When the good ship Cheney sank into the Green River last night, and for a moment, I regretted someone of flexible integrity losing a primary, at the same time, I grinned broadly. Undeniably, history will call Rep. Elizabeth Cheney a patriot. I hope that history and Democrats also do not forget her tug boat line was tied to a garbage scow of warmongering, tax cuts for the rich, homophobia, denying voting rights, and taking away body autonomy from women. When I need a fix of torturous liberalism, I tune into MSNBC. Though their partisan bias feeds my political leanings, I am fully aware I watch to wash my palate of the phony both sides do it corporate pablum fed to me by CNN and the Sunday morning talks shows.
Former Rudy Giuliani aide Ken Frydman made a case for his old boss feeling “nervous” on CNN, “At this point in his life, his goal is to die a free man,” said Frydman. Reasonably, a range of opinions and ideas is needed to find the truth. Still, I want to gag when I see John Bolton continue his book tour on mainstream news outlets or a bevy of former Trump administration spokespeople rehabilitating their embarrassing choice of working for Trump. At those points, I read or find alternatives like Democracy Now. One must be cautious of living in a bottomless political vortex of cruelty, greed, and avarice. At the same time, one must be careful of living in a one-sided silo of information.

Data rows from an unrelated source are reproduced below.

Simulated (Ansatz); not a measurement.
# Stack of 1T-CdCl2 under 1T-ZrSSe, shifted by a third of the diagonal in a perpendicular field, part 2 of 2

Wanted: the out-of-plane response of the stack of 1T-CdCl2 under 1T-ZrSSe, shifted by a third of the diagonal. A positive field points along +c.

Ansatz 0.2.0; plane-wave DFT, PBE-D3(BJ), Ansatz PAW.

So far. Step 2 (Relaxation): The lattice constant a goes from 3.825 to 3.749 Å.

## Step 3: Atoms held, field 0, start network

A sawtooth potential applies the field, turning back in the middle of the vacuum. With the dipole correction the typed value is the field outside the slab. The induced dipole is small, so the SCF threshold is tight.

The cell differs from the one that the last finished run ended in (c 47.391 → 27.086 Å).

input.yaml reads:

To her[Cheney] credit and to the credit of mainly women, who have spoken openly against the former President, men in the GOP have been either eerily silent or propped up their idol with disinformation or downright lies. Although it is an honor to serve the country in the White House, some of these people were staffers with a modicum of influence, such as Olivia Troye, Alyssa Farah Griffin, and Stephanie Grisham. Griffin’s rehab has gotten her a job as a panelist on The View. Confusing influence with assistance seems to be a flaw in all their excuses. I struggled with what has become a blanket argument for members of Trump’s former entourage; I stayed because I tried to be a ‘check’ on what was happening in the administration. There is a sympathetic and admirable quality to those speaking out in the face of professional and physical threat but quietly watching the arsonist and then complaining of the heat later bears some weighty introspection. Some spoke out and disappeared from the scene; Rex Tillerson, Generals McMaster, James Mattis, and John Kelly—who may have disgraced himself most. I suspect McMaster, Mattis, and Kelly quietly departed the stage out of a sense of duty and loyalty. Tillerson sought clearer skies trying to purge his carbon footprint from a polluted presidency. Although some opine that Tillerson caused irreparable harm to the State Department, he reportedly said that Trump was a “moron.”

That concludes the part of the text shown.